MESA’s inclination to blame the IDF and Israel’s government for suppressing Palestinians academic freedom by arrests and incursions into the schools themselves ignores the situation on the ground, because these actions are based on the reality that Palestinian universities operate in a way in which politics, Islamism, and terrorism animate and inform the teaching and political activity of students and faculty alike.

MESA also makes the oft-repeated, though mistaken, claim that the boycott will only target institutions, not individuals, asserting, weakly, “that the BDS campaign against Israel is one that targets institutions and not individuals;” but that excuse is a lie and another way of obscuring the harm that boycotts inflict on actual scholars—the same people that MESA claims to care so much about, assuming they are not Israeli and Jewish.

“SPME is concerned by this disingenuous language which tries to suggest that only institutions, not individuals, will be boycotted, based on their so-called ‘complicity’ with the policies of the Israeli government and the occupation,” said Philip Carl Salzman, SPME’s president. “Institutions do not engage in ‘research, conferences, events, exchange programs, publications or other activities,’ people do—in this case, Israeli academics, most of whom, not coincidentally, are Jewish. The notion that the BDS campaign targets institutions and not individuals is fallacious as it is morally-repugnant, not to mention contrary to what academic institutions represent.”

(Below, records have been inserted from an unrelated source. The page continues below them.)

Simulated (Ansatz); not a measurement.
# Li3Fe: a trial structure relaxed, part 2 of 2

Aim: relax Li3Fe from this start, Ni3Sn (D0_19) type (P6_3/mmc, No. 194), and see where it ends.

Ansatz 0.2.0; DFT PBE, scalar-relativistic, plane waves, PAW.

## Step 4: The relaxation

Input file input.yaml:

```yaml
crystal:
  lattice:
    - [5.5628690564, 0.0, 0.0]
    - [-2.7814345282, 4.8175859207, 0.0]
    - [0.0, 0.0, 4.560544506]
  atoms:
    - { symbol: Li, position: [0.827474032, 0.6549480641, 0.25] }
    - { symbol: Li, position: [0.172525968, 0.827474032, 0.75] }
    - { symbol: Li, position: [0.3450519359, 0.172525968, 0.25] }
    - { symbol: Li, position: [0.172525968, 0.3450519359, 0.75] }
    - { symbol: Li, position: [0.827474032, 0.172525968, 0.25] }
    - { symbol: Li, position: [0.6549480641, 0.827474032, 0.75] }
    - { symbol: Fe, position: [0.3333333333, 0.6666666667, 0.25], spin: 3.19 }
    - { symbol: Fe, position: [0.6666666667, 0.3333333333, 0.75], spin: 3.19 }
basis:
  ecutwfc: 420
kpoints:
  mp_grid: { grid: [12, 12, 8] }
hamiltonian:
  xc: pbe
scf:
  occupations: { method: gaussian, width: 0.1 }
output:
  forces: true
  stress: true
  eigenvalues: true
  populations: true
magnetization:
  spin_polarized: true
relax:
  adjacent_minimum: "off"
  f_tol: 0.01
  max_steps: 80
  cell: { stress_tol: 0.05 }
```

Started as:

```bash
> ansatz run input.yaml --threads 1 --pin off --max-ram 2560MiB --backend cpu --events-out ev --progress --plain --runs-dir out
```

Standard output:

The MESA resolution also makes Israeli academics complicit in the political actions of their country, collectively punishing all Israeli academics for the perceived actions of only a few. “Israeli universities are imbricated in these systematic violations,” the resolution reads, “through their provision of direct assistance to the Israeli military and intelligence establishments.” But since when are academics responsible for the political, military, or diplomatic actions of their respective countries, and why would all academics of one country be held responsible for the perceived misbehavior of their government?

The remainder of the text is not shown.